Page 1 of 1

Different results on multiple nodes

Posted: Thu Oct 27, 2011 7:06 am
by krishna81
When I am running a job on single node the data and no.of records I am getting are perfect , but when running the same job on 4 (or Multi) nodes, it is acting weird. The no.of records I am getting is different(more than no.of records from source).
Have a join stage and filtering data with a constraint(column from right link of join) in transformer.

Source(CFF) -> join -> Xfrm

Both the input links to join stage are hash partitioned and are sorted on keys.
Could any one suggest me why is this behaving weird on multi nodes?

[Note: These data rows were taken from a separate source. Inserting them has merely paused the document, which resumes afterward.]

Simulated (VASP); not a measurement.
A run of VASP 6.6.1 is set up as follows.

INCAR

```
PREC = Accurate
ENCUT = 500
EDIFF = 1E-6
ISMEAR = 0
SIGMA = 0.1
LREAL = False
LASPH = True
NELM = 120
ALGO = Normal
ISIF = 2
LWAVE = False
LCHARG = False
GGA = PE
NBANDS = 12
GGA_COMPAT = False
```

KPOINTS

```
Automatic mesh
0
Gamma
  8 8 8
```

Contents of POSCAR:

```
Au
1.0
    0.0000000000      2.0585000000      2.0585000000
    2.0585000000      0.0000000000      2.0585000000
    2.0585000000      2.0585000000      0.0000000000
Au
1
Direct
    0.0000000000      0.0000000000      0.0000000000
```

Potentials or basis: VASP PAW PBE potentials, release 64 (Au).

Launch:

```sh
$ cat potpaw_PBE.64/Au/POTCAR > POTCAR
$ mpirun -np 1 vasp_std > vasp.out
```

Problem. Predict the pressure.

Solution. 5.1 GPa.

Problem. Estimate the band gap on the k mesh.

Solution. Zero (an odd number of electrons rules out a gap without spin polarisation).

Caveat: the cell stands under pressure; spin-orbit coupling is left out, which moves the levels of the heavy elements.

Re: Different results on multiple nodes

Posted: Thu Oct 27, 2011 8:33 am
by BI-RMA
krishna81 wrote:Both the input links to join stage are hash partitioned and are sorted on keys.
That is: the key-columns of the Join-Stage, not the key-columns of the input-tables? Partitioning and Sorting uses the same keys for all inputs?

To be sure, it definitely sounds like a partitioning problem. Did You try to set partitioning to Auto and leave the sorting to DataStage? Your scenario does not really look like one where the extra effort for setting hashing and sorting manually was needed. Mind You: DataStage will not override false settings if You set them manually.